Digital editions survival kit

2021-10-26, Magdalena Turska

Reconstructing an edition

Computer systems are not meant to last, to the contrary – not only do they require regular maintenance but we need to take into account the unavoidable cycle of major refurbishments. This paper, just presented at the virtual TEI conference, aims to demonstrate how critically important aspects of an edition can be reconstructed from a rather minimal data set and how such a survival kit can be useful not only for disaster recovery but also as a sustainable approach for the maintenance of scholarly publications.

The following schemata are the key components of the survival kit:

  • Source documents
  • Document encoding and transformation scheme
  • Layout templates
  • Interoperable metadata mapping specification

TEI is the perfect archival format for text-centric data: human readable and easy to process – as long as we have the capacity to read text files we can recover the information from a repository of TEI texts. TEI encoded documents with an associated ODD schema and documentation already form a solid basis for reconstruction even if the ODD would say nothing about the final form of the publication as intended by the editors.

TEI source and rendition via the Processing Model
TEI source and rendition via the Processing Model

The TEI Processing Model covers part of this territory, describing how a source document should be transformed for publication. Nevertheless, in the virtual realm, the document is always accompanied by a certain context on the page: controls to zoom in or out, facing facsimile image or switch between normalized and original spellings, just to name a few options. To explicitly define such a context and specify how a publication page would look and behave we can rely on HTML5 layout templates. A modern, web components based approach to website design gives us a beautifully simple and expressive method of assembling web pages from a virtual Lego block equivalent.
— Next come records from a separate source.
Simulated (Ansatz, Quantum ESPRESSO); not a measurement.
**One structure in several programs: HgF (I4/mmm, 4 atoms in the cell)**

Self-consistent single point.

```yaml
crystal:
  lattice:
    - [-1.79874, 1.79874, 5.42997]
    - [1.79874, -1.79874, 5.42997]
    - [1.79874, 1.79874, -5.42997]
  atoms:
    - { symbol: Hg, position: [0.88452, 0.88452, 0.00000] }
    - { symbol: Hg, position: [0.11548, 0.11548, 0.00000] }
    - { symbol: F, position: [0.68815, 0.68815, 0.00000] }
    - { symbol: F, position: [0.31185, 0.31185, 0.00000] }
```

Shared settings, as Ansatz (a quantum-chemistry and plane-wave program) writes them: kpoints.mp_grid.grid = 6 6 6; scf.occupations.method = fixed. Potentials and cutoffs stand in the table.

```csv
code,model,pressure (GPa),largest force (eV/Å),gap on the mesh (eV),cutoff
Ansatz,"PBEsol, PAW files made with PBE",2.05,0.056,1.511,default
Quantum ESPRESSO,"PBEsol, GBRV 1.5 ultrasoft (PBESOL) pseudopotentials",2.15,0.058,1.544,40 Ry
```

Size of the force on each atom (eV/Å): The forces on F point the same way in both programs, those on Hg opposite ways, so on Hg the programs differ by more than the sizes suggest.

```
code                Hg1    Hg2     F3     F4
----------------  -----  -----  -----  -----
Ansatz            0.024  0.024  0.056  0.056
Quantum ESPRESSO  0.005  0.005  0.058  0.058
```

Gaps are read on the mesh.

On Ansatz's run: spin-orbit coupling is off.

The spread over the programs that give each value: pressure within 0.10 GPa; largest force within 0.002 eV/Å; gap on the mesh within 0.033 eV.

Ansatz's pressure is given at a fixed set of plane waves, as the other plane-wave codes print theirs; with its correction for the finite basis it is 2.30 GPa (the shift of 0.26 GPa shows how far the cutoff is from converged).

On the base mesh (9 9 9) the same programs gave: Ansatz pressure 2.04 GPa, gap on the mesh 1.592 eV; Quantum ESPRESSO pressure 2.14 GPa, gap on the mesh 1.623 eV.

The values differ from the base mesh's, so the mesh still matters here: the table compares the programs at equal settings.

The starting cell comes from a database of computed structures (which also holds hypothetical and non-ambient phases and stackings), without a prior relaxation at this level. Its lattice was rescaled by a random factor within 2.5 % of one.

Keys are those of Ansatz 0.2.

HTML5 page layout using web components
HTML5 page layout using web components

The last missing piece is to document how abstract concepts, e.g. author or date of creation are realized in the encoding so we can recover and use them for queries within the publication as well as for data interchange with other systems. Given the richness of TEI it’s impossible to prescribe what metadata needs to be gathered and how exactly it should be encoded in any given project. On the other hand, it is rather simple to express the mapping in XML, e.g. with an index configuration syntax.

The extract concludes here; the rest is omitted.